Epsilon-Delta Proof

Epsilon-Delta proof is a method of proving mathematical statements related to limits, continuity, and convergence. It is an important concept in calculus and real analysis.

The essence of an Epsilon-Delta proof is to show that a given limit exists, by finding a value of delta that corresponds to a given epsilon.

An Epsilon-Delta proof can be written in the form of:

For all ε > 0, there exists a δ > 0 such that |x - c| < δ implies |f(x) - L| < ε.

Where:

• ε is a small positive number, representing the allowable error or tolerance.
• δ is a small positive number, representing the distance from the point c over which the function f(x) is to be examined.
• c is the limit point where x is approaching.
• L is the limit of f(x) as x approaches c.

Let's take an example of an Epsilon-Delta proof for the limit of a function f(x) = 2x + 3, as x approaches 2.

## Example Epsilon-Delta Proof

We want to show that the limit of the function f(x) = 2x + 3, as x approaches 2, is 7.

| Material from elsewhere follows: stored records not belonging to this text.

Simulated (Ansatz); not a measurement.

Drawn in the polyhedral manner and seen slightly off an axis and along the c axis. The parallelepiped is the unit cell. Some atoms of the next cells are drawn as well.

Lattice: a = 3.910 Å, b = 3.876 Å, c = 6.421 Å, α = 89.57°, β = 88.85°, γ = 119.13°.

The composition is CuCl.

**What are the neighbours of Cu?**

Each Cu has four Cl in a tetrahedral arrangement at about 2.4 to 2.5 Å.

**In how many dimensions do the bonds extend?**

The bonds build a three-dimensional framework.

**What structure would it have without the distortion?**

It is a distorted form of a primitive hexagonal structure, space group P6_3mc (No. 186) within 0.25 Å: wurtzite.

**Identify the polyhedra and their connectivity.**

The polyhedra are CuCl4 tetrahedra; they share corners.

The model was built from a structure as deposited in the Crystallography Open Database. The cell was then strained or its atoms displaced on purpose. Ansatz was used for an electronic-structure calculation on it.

We start by assuming ε > 0, and we want to find a δ that satisfies

| x - 2 | < δ => | (2x + 3) - 7 | < ε.

To simplify the right-hand side of the inequality, we can rewrite it as:

2 | x - 2 | < ε.

Let δ = ε / 2, then we have:

| x - 2 | < δ => 2 | x - 2 | < 2 δ.

Substituting δ with ε / 2, we get:

2 | x - 2 | < ε / 2 * 2 = ε.

Which means that the limit of the function f(x) = 2x + 3, as x approaches 2, is indeed 7.

In summary, an Epsilon-Delta proof is a rigorous mathematical method of proving that a limit exists, by finding a suitable value of delta that corresponds to a given epsilon. It is an essential concept in calculus and real analysis that helps in understanding the convergence and continuity of functions.